An archaeologist’s estranged daughters.
1907: The dawn of Egyptology is a time of imperialism and plunder, opulence and unrest, and Dr. Warren Ford, esteemed archaeologist, is the man of the hour. His daughters–intellectual Lila, on the eve of her debut as a Manhattan socialite, and nonconformist Tess, who dreams of following in his footsteps–have always lived in his shadow, and their lives couldn’t feel more different. But when a secretive organization seeks to find a lost relic legendary for its dangerous power, it isn’t Dr. Ford they turn to–it’s his two remarkable daughters.
A legendary artifact known as the Serpent’s Crown.

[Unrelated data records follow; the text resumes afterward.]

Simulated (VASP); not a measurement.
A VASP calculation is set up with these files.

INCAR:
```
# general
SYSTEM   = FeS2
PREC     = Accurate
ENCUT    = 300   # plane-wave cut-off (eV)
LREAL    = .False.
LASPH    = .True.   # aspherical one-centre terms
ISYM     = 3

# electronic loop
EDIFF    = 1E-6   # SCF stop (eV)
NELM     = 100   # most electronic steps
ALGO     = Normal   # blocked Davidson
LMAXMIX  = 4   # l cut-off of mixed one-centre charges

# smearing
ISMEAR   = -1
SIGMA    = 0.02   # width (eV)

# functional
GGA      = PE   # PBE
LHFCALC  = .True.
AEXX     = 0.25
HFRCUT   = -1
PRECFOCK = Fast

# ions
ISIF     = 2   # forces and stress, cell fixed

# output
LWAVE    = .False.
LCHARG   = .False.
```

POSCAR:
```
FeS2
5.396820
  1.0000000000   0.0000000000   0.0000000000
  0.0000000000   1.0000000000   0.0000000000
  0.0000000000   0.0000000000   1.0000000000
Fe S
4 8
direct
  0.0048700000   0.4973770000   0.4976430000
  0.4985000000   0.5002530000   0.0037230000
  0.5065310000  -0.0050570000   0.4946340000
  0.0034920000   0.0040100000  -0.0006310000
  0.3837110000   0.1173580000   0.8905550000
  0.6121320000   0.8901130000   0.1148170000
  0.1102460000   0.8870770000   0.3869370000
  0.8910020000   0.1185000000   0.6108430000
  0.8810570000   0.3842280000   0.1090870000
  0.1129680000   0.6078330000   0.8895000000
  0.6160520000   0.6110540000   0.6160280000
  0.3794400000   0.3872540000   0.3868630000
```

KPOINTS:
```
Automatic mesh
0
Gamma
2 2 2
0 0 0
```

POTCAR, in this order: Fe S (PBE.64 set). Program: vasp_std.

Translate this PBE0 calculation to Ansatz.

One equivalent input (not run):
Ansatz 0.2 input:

Rumored to reside in the mysterious Tomb of the Five Ladies, the Serpent’s Crown will only be found by solving a seemingly impossible riddle that will open the tomb–and the organization believes that one of the Ford daughters holds the key to deciphering the code. What was supposed to be an elegant debutante ball for elder sister Lila quickly turns sinister when Tess is kidnapped and put on a ship across the Atlantic. When Lila and her father realize that Tess’s life is in danger, they must act quickly to track her down and stop the Serpent’s Crown from falling into the wrong hands.
A puzzle three millennia in the making.
A race for the Crown begins, with Lila and her father in hot pursuit of the organization and Tess. With lives at stake, the fractured family must keep their wits about them, find the artifact, and escape the ruthless men who are also determined to possess the Crown and use it to their own advantage–no matter the cost.
In this women-centered nod to the beloved Indiana Jones stories, The Antiquity Affair is a high-stakes, trans-Atlantic thrill ride, with the page-turning excitement and romance of classic adventure novels and a poignant story of sisterhood at its core.
Lantern light glitters against the golden object in my hand. Such a curious thing. So small to contain such power.
As a ‘female-heroine take on Indiana Jones’, The Antiquity Affair is exactly what you’d expect.
A lot can be said about The Antiquity Affair, not the least being that it is never boring. With two very different sisters telling this story, they don’t share the same perspective even when they’re together. Taking place in the US, Egypt, and France… it’s a lot of ground to cover in very little time. For the most part, the timeline seems realistic – it’s refreshing that it takes days and weeks to traverse the globe, make plans, and travel further. It gives the relationships time to develop and softens the slight instalove undertone to the narrative.
I appreciated how the over-the-top aspects (cults and kidnapping and mind control crowns) mingled so easily with the incredibly realistic (corrupt governments and officials, colonialism, the theft of archaeological discoveries and ancient relics from their country of origin). It was clear to see the respect for Egyptian culture and history, the Egyptian people, and their mythology. Contrasting the cult’s actions and plans for the country with how Alex and Samy made decisions was interesting and insightful.
After a high-stakes, very intense story, I can only hope that The Antiquity Affair is the start of a series. The ending seems to hint at future archaeology adventures starring the Ford sisters, and it would be nice to see these relationships – between the sisters and others – developed further.